Indeed, giving him a name that meant "drawn from the water," announced that he, too, was a sort of a god or demigod. It was a royal, kingly name - the word "Moses" is related to the root of the name "Rameses" as well.
Batya established Moshe soundly within the Mitzri framework and belief system, building him into a great man… a man who would one day stand before Hashem at the bush and ask, “who am I?” So who was he?
He was Mitzri, Egyptian through and through. He spoke the Mitzri language, wore their clothes, and had a name and background that proclaimed his importance in Mitzri society.
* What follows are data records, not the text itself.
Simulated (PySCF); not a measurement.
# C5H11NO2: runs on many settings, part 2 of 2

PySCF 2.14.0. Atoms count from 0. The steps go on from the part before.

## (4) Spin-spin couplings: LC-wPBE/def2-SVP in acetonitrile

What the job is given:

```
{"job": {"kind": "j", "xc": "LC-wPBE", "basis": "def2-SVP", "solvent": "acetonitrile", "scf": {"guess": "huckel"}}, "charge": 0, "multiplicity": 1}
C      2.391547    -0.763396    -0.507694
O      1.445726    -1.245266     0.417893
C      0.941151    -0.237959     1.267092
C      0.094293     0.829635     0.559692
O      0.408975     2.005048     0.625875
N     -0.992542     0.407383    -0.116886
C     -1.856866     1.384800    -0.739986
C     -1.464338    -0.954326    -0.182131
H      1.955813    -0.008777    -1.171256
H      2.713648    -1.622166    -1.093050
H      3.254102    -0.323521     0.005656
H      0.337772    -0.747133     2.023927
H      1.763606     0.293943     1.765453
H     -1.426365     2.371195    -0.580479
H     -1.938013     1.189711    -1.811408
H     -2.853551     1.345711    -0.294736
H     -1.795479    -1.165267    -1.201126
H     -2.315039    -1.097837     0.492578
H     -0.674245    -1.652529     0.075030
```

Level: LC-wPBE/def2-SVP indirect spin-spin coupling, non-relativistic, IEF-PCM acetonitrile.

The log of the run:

Which made him exactly the man to lead the Jews out of Egypt. We see something like this a little later in the Torah when we learn about the Para Aduma, the red heifer. It’s called the “quintessential chok” – a law we can never understand. The water is impure, but has the ability to purify others.
Moshe Rabbeinu was steeped, absolutely soaked, in Egyptian tumah, impurity. He had reached the 49th level, for sure. But he had the ability – because he was chosen by Hashem – to purify others.
The Jews couldn’t see that when he came back to Mitzrayim and stood before them. Oh, I’m sure they loved him to bits. They must have innately trusted him, because they adored all things Egyptian. They just didn’t believe that he was the redeemer.
They huddled. They whispered. They chatted. And they said – let’s go to the “gadol hador.” Who was not, as it turns out – according to a midrash – a gadol at all but a gedolah: Serach bas Asher, the same daughter of Asher who had, as a young girl, unblinded Yaakov with the news that Yoseif was still alive in Mitzrayim.
They told Serach, “So there’s this guy, says he’s the redeemer. He did all kinds of great tricks.”
“Hmm,” she said. There were lots of magicians in Mitzrayim, and they could all do tricks.
“He told us ‘pakod pakadti,’ that he’s sent from Hashem.”
“Yup, that’s him.” She knew right away.
The words were more important than the signs; the song, rather than the vision. Serach knew it was easy to fool these men with flashy visions – less simple to trick them with words.
Which brings us back to the main question. Why were the Jews redeemed from Mitzrayim?
Rashi’s explanation of Hashem’s second answer to Moshe seems most true to me. He saved them because He had a plan. They may have preserved their clothing, names and language but they were very, very impure. A midrash says when they crossed the Yam Suf, a malach demanded of Hashem, “these [the Mitzriyim] are idol worshippers and these [the Jews] are idol worshippers. Why are you killing these and saving these?”
There’s nothing special about the Jews. To say anything else would make us a weird kind of racist (because what kind of race lets you convert and become a full member?). Or rather, the only thing special about us is our partnership with Hakadosh Baruch Hu. We were redeemed through the righteous women who heard Hashem’s tune and sang in perfect harmony.
It’s tough to figure out what the takeaway is. If the Avos couldn’t see Hashem’s plan, how can there be any hope for us?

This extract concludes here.